Guest Commentary: Perspectives on Katrina
By Deborah Peterson Small, Guest Writer
Lately, there has been considerable media focus on the racial fallout from the Hurricane Katrina disaster. A recent poll by the Pew Research Center found that more than two-thirds of blacks believe the response by government officials to the Katrina crisis would have been faster if the victims had been white, while more than 77 percent of whites disagree with that assessment. The Bush administration is busy trying to repair the damage and shore up support among black leaders by appealing to their friends in the black clergy.

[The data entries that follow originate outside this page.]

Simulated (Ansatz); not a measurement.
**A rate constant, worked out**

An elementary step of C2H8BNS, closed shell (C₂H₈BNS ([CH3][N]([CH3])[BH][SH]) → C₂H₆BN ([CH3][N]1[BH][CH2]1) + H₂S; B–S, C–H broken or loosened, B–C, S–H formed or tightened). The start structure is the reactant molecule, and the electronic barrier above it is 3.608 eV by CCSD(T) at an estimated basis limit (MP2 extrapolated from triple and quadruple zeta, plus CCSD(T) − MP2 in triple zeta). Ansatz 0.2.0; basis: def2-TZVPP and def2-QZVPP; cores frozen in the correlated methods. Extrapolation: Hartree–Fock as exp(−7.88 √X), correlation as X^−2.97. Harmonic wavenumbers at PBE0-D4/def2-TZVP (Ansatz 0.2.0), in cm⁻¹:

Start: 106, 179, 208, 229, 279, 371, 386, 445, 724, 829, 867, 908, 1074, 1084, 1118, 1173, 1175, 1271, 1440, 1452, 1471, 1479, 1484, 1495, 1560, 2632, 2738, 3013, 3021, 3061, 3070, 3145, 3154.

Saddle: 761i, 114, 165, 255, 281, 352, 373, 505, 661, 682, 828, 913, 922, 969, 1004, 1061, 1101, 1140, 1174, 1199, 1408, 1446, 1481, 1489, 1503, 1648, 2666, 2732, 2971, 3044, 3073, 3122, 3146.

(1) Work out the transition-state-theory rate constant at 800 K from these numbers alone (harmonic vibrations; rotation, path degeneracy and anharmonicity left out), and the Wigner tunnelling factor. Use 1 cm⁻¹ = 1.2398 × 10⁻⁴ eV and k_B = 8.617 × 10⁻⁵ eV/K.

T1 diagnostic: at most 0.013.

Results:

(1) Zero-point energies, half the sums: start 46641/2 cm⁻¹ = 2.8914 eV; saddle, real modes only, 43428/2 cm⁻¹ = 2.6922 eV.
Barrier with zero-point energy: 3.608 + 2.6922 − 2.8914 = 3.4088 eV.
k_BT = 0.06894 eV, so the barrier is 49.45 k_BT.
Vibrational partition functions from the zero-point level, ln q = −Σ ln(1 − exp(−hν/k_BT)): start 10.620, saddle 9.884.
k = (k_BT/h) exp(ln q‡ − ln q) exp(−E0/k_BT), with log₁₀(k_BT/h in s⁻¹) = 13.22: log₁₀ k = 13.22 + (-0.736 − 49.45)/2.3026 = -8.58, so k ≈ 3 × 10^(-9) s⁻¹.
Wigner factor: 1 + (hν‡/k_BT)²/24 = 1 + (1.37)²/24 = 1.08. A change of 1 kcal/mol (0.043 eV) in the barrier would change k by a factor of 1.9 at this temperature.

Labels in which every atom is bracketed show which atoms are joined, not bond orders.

The tremendous racial divergence in opinion on this issue reminds me of the response to the O.J. Simpson and Rodney King verdicts. In both of those racially charged cases there was a stark difference between how blacks and whites viewed the same events. The huge racial divide which persists in this country is once again revealed by the dramatically different perceptions of the way the Katrina disaster was handled.
I think this difference in perception and the media's response to it has a lot to do with the way blacks and whites approach the issue of racism. Many whites rightfully reject the notion that President Bush and administration officials failed to respond efficiently to the people trapped in New Orleans because they were predominantly black and poor. Their view of racism is defined as overt racial animus and they don't think this President acts from that space. On this point I would agree. I think the problem comes from the failure of whites to acknowledge the pervasiveness of structural racism and the impact it has on the daily life of most African-Americans, especially the poor.
When blacks talk about modern-day racism we are generally referring to institutional racism, namely a whole host of processes and policies that are designed to advantage whites at the expense of others and concentrate the nonwhite urban poor in pockets of chronic disadvantage. Many studies over the past decades have mapped racial outcome disparities in urban settings, and it is clear that urban political economies do not operate in ways that are race-neutral. African Americans, Latinos and other minorities are placed at a disadvantage in disproportionate numbers by these systems.
Less obvious but no less real are the ways in which the nation's historical legacy of racial stratification operates in the current period to undermine the prevailing paradigm of equal opportunity. From its inception, America has defined race in a way that privileges "whiteness" in every dimension of life. The notion of who qualifies for membership in this group has evolved since slavery, but those still excluded from it bear a crippling burden of negative stereotyping by the majority, as well as other, more active forms of social marginalization.
All this means that race and racism amount to far more than a problem of interpersonal relationships; they are active generators of the economic, physical and other problems of place that still afflict the predominantly black poor and were in stark evidence among the New Orleans Katrina victims.
When rapper Kanye West says, "George Bush doesn't care about black people," he isn't accusing the President of thinking like a Klansman or Archie Bunker type. He knows, like the rest of us, that Bush appears to have many prominent black friends. However, it is hard to ignore Bush's obvious discomfort with the poor and disadvantaged.
Despite regularly clothing himself in the mantle of "compassionate conservatism," Bush's record is long on conservatism but exceedingly short on compassion. His administration has cut millions of dollars from social welfare and anti-poverty programs, opposed government funding for reproductive health services for poor women, and promoted school vouchers as an alternative to investment in urban schools. His attorney generals have promoted ever harsher and more punitive criminal justice policies that lead to increased incarceration of minorities and the poor. To assert that his policies demonstrate indifference is hardly demagogic or extreme. We need to work on developing ways to distinguish the role of societal structures in perpetuating negative outcomes for the poor.
While in many urban areas a disproportionate percentage of the poor are black or Hispanic, there are many pockets of white poverty desperately in need of attention. The tragedy on the Gulf Coast provides a unique opportunity to develop alliances with those struggling to rebuild their lives that focus on the role of poverty in limiting social and economic mobility.
Deborah Peterson Small is executive director of Break the Chains, an organization that promotes drug policy reform. She is the co-chair of NOW's Advisory Committee on Women and Drug Policy.